Russia jails Gulag historian for 13 years on sex charge

Russia jails Gulag historian for 13 years on sex charge

Yury Dmitriyev has worked on exposing the horrors of the Soviet era
Yury Dmitriyev has worked on exposing the horrors of the Soviet era

MOSCOW - A Russian court on Tuesday sentenced a respected Gulag historian, Yury Dmitriyev, to 13 years in prison on a controversial child sex charge.

Dmitriyev is known for his work for the prominent rights group Memorial, locating the mass graves of victims of Stalin's terror.

The 64-year-old has faced a series of trials on related charges, at which he has pleaded not guilty.

Supporters insist he is being targeted because of his work exposing the horrors of the Soviet era.

He was initially arrested in 2016 and charged with child pornography over several nude photos of his adopted daughter that he said he took to monitor her growth. A court acquitted him in 2018.

This not-guilty verdict was later overturned by a higher court and he was put back on trial on a new charge of forced sexual acts involving a child.

He was sentenced to 3.5 years in jail in July this year, most of which he had already spent in pre-trial detention.

Prosecutors appealed against the verdict, asking for a harsher sentence, while Dmitriyev also filed an appeal asking for all charges to be lifted.

As a result, the supreme court of the northwestern Karelia region on Tuesday issued a new, far harsher sentence that cancels the previous one.

"Dmitriyev has been found guilty of committing the crime with a punishment of 13 years of imprisonment in a harsh-regime penal colony," it said.

- 'Politically motivated' -

He still faces hearings on two other charges.

"It's obvious that this verdict was not based on law, that this verdict is politically motivated," a senior Memorial member, Oleg Orlov, told the Echo of Moscow radio station.

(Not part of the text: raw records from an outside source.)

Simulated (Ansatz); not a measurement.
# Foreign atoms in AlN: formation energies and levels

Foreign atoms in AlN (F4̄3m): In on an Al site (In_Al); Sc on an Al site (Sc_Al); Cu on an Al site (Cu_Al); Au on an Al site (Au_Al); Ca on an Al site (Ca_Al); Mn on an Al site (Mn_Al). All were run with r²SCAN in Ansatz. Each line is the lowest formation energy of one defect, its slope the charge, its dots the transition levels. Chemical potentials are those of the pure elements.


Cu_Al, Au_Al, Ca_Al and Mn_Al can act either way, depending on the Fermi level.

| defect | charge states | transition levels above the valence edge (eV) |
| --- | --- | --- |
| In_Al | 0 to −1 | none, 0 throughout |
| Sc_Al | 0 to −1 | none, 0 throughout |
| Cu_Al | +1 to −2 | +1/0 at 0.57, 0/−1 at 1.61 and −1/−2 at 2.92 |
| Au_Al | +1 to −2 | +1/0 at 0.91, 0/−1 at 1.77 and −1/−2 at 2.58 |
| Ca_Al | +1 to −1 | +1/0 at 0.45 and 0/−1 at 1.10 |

"Memorial and the defence will fight against this sentence," he added, with an appeal to a higher Russian court and a complaint to the European Court of Human Rights.

"The Karelian Supreme Court’s decision to prolong historian Yuri Dmitriyev's already unjust sentence by an outrageous 10 additional years is another step backwards for #humanrights and historical truths in #Russia," tweeted Rebecca Ross, spokeswoman for the US embassy in Moscow.

Dmitriyev spent decades locating and exhuming mass graves of people killed under Joseph Stalin's rule, including in the notorious Gulag network of forced labour camps, and set up a memorial to them in Karelia.

The Memorial rights group declared Dmitriyev a political prisoner and said the real reason for his prosecution appeared to be "his activity in preserving the memory of political repressions".

Memorial investigates Soviet-era persecution of political prisoners and also campaigns against present-day rights abuses.

Russian authorities have cracked down on the organisation and labelled it a "foreign agent."